Are children allowed to interrupt?

Jul, 16, 2020

Twenty years ago this question would seem ludicrous. Of course children would have to wait their turn while the adults were talking. Today it is not quite so straightforward. As our generation of parents try hard to validate feelings, boost self-worth and ensure our children feel happy and good about themselves, saying no and denying our children our 100% attention can feel like it negates this very aim.

Consequently, many of us loving and well meaning parents find that even in our own friendship group children interrupt – and in some cases a lot! I’m sure you will agree that when you are child free and with a friend who constantly respond to their child’s every comment or request – it can feel frustrating. To say the least. After you leave – you wonder what you even talked about because everything blurred into one big disruption.

As with anything parenting related – there is no right or wrong here. There’s only cause and effect. And a couple of things we might want to consider are;

  • what is your long term parenting goal?
  • what do you fear?
  • How do you want to show up when with other people?

Let’s address these one by one.

What’s your long term parenting goal?

Rarely do we consider the long-term ramifications of the way we live right now. On a daily basis. Few of us give second thought to the trajectory that our current lifestyle, relationship habits and parenting style predicts – and concern ourselves way more with the day to day firefighting of family life. Living in response to what’s thrown at us – as opposed to living more intentionally.

It need not be as lofty and complex as it sounds – but it pays off to adopt a meta view of our parenting style from time to time and ask ourselves if we are happy with the consequences of allowing what we allow. And responding the way we respond.

Here’s what I mean:

You might aim to raise a child who has a good sense of self – in relation to others. A child who doesn’t question his worth and doesn’t need to work to receive your love – but who is able to balance this against a sense that he’s not the most important person in this family or in a given social setting.

If that is the case – it would make good sense to use moments when your child interrupts to teach this lesson.

What do you fear?

What is holding you back from telling your child to not interrupt in social situations? Many of the parents I work with say that they don’t want their child to feel overlooked and unimportant. In a bid to be a ‘good parent’ many of us might therefore allow interruptions some days – and other days not.

The trouble is that when we’ve then had enough and feel overwhelmed by the incessant interruptions and requests – we eventually snap. And set our boundary in a hurtful and shaming way – one that communicates the exact opposite to our child than what we actually want to say.

Therefore – it is kind to be clear – and be consistent.

“I’ll hear you out when there’s a pause”

“I’d like you to wait until we’re done talking”

“I know you have something you’d like to say – and I’ll hear you out in a minute”
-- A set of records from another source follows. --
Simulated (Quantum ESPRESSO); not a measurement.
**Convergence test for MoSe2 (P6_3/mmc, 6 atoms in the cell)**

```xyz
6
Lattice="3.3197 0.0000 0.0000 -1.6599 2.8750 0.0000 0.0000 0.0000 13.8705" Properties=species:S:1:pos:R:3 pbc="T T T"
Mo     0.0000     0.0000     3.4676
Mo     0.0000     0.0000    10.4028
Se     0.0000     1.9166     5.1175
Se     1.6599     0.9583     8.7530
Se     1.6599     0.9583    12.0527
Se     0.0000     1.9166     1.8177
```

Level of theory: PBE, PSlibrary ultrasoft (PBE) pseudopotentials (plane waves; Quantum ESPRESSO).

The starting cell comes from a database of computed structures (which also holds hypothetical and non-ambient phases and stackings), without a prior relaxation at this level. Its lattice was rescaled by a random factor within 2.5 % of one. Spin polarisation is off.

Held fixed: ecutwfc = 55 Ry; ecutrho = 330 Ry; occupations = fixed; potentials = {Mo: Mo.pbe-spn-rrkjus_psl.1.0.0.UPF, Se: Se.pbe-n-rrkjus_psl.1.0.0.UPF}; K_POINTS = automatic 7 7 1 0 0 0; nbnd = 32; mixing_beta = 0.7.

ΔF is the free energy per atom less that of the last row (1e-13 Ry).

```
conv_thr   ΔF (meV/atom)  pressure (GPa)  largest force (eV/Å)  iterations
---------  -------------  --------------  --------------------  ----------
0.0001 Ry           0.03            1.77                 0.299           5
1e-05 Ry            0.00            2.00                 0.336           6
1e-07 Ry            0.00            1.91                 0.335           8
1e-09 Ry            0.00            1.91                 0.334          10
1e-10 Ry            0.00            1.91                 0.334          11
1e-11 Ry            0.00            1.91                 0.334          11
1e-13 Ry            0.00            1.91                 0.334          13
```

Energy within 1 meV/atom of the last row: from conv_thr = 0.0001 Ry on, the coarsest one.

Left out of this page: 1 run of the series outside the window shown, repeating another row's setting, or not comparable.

These are ways that we both acknowledge our child, while at the same time letting them know what we’d like. When we set our boundaries respectfully it is easier for them to comply with our instructions. Of course the younger the child, the more our attention is required. However, young children soon learn the etiquette that we subscribe to if we keep to it with consistency and teach with patience and respect.

What do you want to model?

Our kids are our little shadows. And while they don’t always listen to us – they seem to become like us. Which is both good and bad news. Far more important than what we say – is HOW we say things, what we do and how we live in terms of role modelling who to be in the world.

Really allowing this to sink in begs the question; am I happy with what I role model? I for one can tell when my tone has been a bit harsh for a period of time – and can see my little shadows speaking to each other or responding to me in the same harsh tone. If I set my boundaries through the use of threats – I will soon see my daughter say: “If you don’t give it to me – I don’t want to ever play with you”.

There is power in knowing that we are a powerful role model – because a lot of unwanted behaviours can be straightened out by being willing to take a good hard look at ourselves.

  • Am I interrupting my children? – With no regard for what they are doing or who they are talking to?
  • Am I respectful of their boundaries – and willing to listen even if I don’t want to change my own agenda?

Most of us will find that we could do with being more mindful of what we model. Our level of self-awareness really is our parenting super power! And when we are willing raise our own game – while raising our kids – parenting becomes an opportunity for growth and connection.